Anyone who shares my perverse fascination with mass-produced pop culture would probably also tell you that the best place to understand the role of sexuality within a particular society is, in fact, its mass-produced pop culture.
Recorded music’s diffuse and inexpensive channels of distribution and production have long lent it to sexual content. The independent record industry has been less vulnerable than its more centralized counterpart, the film industry, to external regulation and censorship. As a non-visual medium, though, music has generally limited itself to sexual humor, boasting, innuendo and sound effects. The sensory and more narrative experience of film has played the more critical role in sex’s media mainstreaming.
Still, cinema and recorded music (not to mention non-recorded media like magazines and books) have charted similar, sometimes converging, courses in both their place in American culture and their representations of American sexuality. For every blue burlesque record, bit of 78 rpm hillbilly and blues innuendo, or album of bedsprings squeaking, there was an exposé of nudist camp culture or a Russ Meyer movie. Sex’s weirdly sublimated existence at the fringes of music and film tells us just as much about our puritan hang-ups as it does about our actual sexual practices.
Mainstream pop culture started to loosen up in the ‘60s. By the 1970s, counterculture had seeped its way into mass culture, and, electrified by the spirit of economic opportunism and hippie-era free love, Americans momentarily achieved a sort of embarrassed stalemate with their sexuality. Joy of Sex was a bestseller and there was, of course, the Pill. Wives read about key party foibles in Cosmopolitan magazine. Hipper couples made that furtive trip to catch Deep Throat. After all, Johnny Carson had done it.
Film probably did more any other popular medium to change the landscape of sexuality and to reclaim it from media marginality. But there’s no denying the sexiness and air of sex about a lot of the pop and soul (and later, disco) of the era either. If nothing else, hits like Serge Gainsbourg and Jane Birkin’s heavy-breathing “Je T’Aime” (hear an excerpt here) and the Chakachas’ “Jungle Fever” (excerpt here) and the Hair soundtrack measured that changing sexual landscape. Movies like Emmanuelle or Last Tango in Paris may have been pushing the envelope of popular discretion, but, still, you were more likely to only own their soundtracks.

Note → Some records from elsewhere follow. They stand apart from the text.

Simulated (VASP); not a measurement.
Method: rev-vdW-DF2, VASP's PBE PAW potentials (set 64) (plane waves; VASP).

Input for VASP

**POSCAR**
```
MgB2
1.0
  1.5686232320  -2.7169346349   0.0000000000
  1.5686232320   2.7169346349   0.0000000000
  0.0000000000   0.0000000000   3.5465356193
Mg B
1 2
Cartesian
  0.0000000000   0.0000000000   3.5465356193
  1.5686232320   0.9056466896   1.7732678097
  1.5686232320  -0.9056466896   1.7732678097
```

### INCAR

I’ll leave such needless analysis at that, though. I offer up this week’s selections as part of the first annual Office Naps Sex Issue, and in the resurrected, gaudy spirit of Porno Chic. (And thank you Wikipedia, you pop culture godsend, for carrying such an entry to begin with.)
1. Manpower, Please Love Me (Erotica) (Philips)
This was actually the Welsh progressive rock group Man, renamed here by Philips Records as the more prurient “Manpower” for the U.S. release of their 1969 debut album Revelations. It’s an album lauded – at least by those who care about such things – as a sort of concept-rock masterpiece. I can’t personally attest to its music, but I can tell you it’s an album with titles like “The Future Hides Its Face,” and “And Castles Rise in Children’s Eyes” and liner notes which extoll Man in near-cosmic terms, promising that “there will be ‘a beginning but no end’ to their music.” Sure. Sounds great, guys.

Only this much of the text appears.